File number in scheduling becomes zero when a tape is full and then unloaed from the drive

Hi, there,

We are using CTA 4.7.3, and recently we found a strange problem with the scheduling system.

We now have ~100k files about 100TB waiting for migration frequently. Often, a tape gets full and there are still files in the waiting queue. When the new full tape is unloaded and removed from the drive, the file number of the corresponding tape pool is changed to zero, and then increased back to its original value. Meanwhile, the oldest age from cta-admin sq changed to 0 or a much smaller value. Showed as follows,

Has anyone had such problems?

Here is another case.

Hello biyujiang,
we have effectively seen this issue in production as well beginning of June 2022.
1 full Archiving tape was consuming the full archive queue and requeuing everything.
The observable result was that all the tapes were dismounted and the full archive queue reinjected later → oldest ages back to 0 and then everything was remounted again.
This bug has been fixed in cta v4.7.5-1.

Here is its entry in the CTA Release notes:

- cta/CTA#1225 - Fix bug causing tapeserver to sometimes pop the entire archive queue at the end of the mount

You should upgrade to at least CTA 4.7.5-1 to get this fixed.
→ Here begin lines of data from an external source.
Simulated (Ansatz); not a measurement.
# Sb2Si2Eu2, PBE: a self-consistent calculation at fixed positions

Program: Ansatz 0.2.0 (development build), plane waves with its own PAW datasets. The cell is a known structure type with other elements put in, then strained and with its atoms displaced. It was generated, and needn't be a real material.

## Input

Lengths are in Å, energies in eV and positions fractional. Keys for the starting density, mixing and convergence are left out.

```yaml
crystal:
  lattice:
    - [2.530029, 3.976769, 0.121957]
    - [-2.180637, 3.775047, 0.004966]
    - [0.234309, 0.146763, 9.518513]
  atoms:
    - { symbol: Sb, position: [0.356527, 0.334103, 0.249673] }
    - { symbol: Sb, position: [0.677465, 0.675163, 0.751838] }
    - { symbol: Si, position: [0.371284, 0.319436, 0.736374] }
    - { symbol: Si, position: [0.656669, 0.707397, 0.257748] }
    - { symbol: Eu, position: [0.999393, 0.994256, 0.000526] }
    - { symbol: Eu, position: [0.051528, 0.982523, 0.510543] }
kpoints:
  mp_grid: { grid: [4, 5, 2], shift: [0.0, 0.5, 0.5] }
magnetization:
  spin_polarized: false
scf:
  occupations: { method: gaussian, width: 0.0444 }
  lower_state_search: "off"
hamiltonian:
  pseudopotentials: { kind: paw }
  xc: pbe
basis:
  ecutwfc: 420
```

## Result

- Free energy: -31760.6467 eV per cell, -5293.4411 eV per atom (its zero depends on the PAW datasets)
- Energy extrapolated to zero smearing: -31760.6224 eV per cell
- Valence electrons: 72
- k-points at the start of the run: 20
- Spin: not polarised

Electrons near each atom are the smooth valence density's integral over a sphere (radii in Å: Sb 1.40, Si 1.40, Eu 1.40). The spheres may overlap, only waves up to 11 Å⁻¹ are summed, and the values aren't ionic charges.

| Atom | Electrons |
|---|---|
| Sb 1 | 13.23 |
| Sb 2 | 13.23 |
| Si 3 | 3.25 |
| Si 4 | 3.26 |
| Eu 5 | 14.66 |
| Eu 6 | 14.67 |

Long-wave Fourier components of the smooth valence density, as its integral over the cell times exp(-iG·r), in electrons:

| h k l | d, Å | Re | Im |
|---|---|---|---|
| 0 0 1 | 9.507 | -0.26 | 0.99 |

Good and thanks for the explanation. We didn’t notice the message before. So we will upgrade to a higher version when we are ready.

We identified this bug in our standard stress test since 4.7.1-1, but identifying the exact reason was much more challenging…

We need to find a way to clearly communicate this kind of bugs to the community.

This archive queue bug is present in CTA versions between 4.7.0-1 and 4.7.4-x: fixed in 4.7.5-1.

Great. After upgrading to 4.7.7, this bug disappeared. Perhaps some more obvious upgrading suggestion notices in the release notes would be better.